I was thinking earlier in the year, as I walked through the Harlequin Centre, that other towns and cities seem to retain the names of their malls. Watford, I believe has an Intu or is it intu, or at least that is who keeps emailing me their latest offers, which, as it is something of a long way to go for a Saturday shop, no matter how attractive the discounts, I have to bin.

Of course so much that is established is thought by the new young thrusters as looking somewhat tired and dog-eared and in need of a make-over. People make a career out of updating something that is quite serviceable.

It is a trend to renew, often for the sake of change, as if a new coat of paint changes the basic fabric or the service.

However, I digress, for as we were walking through the Mall, which runs alongside Watford’s High Street, we came across a sign offering lunch.

It was not the price of £5.25 that caught my eye but the fact the eatery – housed in one of the high street multiples - was offering “traditional British fare”. I immediately scanned the five-item menu, expecting to see toad-in-the-hole, meat and two veg, brown Windsor soup, fish‘n’chips and cottage or shepherd’s pie.

In a sense I was not disappointed for indeed cottage pie and fish’n’chips were on offer but it was the British antecedents of the other three items that eluded me. Apparently spaghetti bolognaise, chicken tikka and lasagne constitute traditional British meals.

Now I can only hazard a guess as to what the inhabitants of Bologna, the Punjab or Naples would make of such claims for these meals to be regarded as traditionally British. Yes, we do eat enough of them but being a regular and enthusiastic customer does not mean you can take over the restaurant or claim the dishes as your own.

The Brits eat a lot of paella on their holidays and consume gallons of San Miguel but that does render these items traditionally British fare.

I suspect the printed menu that appeared in Intu and numerous other branches of the chain, was written by someone who was born in the 1990s and did not know any better, as with the young contestant on Pointless the other night. When answering a question of assassinations, she decided the person killed In Dallas by Lee Harvey Oswald was JR.

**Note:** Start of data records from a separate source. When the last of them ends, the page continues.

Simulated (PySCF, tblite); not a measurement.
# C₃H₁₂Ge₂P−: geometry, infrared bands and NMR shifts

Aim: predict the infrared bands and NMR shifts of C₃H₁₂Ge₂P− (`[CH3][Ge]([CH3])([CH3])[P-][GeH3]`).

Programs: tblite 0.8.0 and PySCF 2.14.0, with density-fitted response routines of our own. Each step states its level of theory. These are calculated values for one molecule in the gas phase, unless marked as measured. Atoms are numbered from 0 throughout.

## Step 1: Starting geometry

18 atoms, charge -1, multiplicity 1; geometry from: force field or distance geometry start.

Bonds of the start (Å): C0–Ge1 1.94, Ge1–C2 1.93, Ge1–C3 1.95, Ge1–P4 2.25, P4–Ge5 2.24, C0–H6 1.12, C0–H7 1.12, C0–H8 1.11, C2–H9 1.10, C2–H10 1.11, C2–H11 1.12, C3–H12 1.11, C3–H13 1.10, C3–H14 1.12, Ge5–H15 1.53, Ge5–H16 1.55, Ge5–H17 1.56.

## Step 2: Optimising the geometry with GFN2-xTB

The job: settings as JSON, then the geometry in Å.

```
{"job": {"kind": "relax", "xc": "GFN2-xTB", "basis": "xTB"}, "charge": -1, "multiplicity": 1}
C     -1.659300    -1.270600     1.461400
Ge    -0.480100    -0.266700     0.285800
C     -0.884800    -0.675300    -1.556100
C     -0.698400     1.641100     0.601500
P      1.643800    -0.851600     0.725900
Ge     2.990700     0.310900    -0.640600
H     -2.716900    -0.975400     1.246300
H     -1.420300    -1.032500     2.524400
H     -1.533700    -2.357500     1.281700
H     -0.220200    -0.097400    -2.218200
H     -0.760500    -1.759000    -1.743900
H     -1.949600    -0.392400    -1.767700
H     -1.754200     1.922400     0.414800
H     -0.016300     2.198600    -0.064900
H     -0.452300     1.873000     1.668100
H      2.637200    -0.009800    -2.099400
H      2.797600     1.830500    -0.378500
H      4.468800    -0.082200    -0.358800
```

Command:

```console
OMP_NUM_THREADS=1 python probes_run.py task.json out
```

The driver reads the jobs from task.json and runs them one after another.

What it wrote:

OK, so there is a claim tikka massala was invented in Glasgow or London, but there is no denying chicken tikka per se is Indian.

I remember when we moved to Limousin, a woman from Nottingham rubbished French food. She had moved out to France and was extremely disappointed. “I just cannot understand why France has this reputation for cuisine,” she said.

The fact was she did not appreciate the Brits had hijacked the recipes for trout and sole meuniere, steak au poivre, beef bourguignon, duck a l’orange and numerous other dishes.

“But what other dishes do they do? You get all those in the UK?” she said.

I asked her how many UK dishes you can order in regular French, Italian or German restaurants. Precisely none – and the continentals know where chicken tikka, spaghetti bolognaise and lasagne originate.

“We do fusion in the UK. We mix up various meals,” she protested.

”Quite. The French don’t have to, whereas toad-in-the-hole and brown Windsor has never really caught on much beyond Margate.”

Not, I hasten to add, that I am denying that it is a delight to eat out in the UK. There is a variety of choice but the days of meat and two veg’, have long gone. British cuisine is delightfully cosmopolitan, whereas it was once straitjacketed, unadventurous and boring.

Similarly British supermarkets are filled with various sauces, pastes and spices, which help you obtain the subtleties of foreign taste. Try as I might, I have yet to come across a base paste for shepherd’s pie in any French supermarkets.

Mind you, we did frequent a restaurant in Spain for many years and one night we bumped into the owners who were out for a late-night meal in an English bar-restaurant. “We just love your shepherd’s pie,” they told me.

And I love it too and we have it regularly at home.

There are other English dishes or items I miss and I tend to have fads, possibly fed by the fact we cannot obtain the items in France, which gives them an exaggerated importance in my list of taste-bud preferences. Back in the UK, if Ellie said she had bought some crumpets or hot-cross buns, it would be occasional, valued and thoroughly enjoyed. Some people hate pork scratchings, black pudding, ginger beer, Heinz cream of tomato soup, water biscuits, English crackers, etc but over the past ten years we have tended to bring back bulk consignments of these items.

Hence my claim to having fads, for I am just emerging from my ginger beer fad and in varying degrees all the other items that I thought I had missed.

However, whereas we once drove back loaded with these items, our shopping is more conservative now. We do have a number of Indian curries when back in the UK and Thai meals as well, simply because they are not easily available in France. As for the other items, I suspect it is down to auto-suggestion. You cannot obtain fish’n’chips in France so we tend to indulge in that dish as well, discovering we eat more from the chippies now we live in France than we ever did in England.

Unfortunately I am unable to bring real ale back to France with me. That is probably the biggest single consumable I miss. You cannot obtain that in France or any of our neighbouring countries. Now that is what I rate as traditional British fare.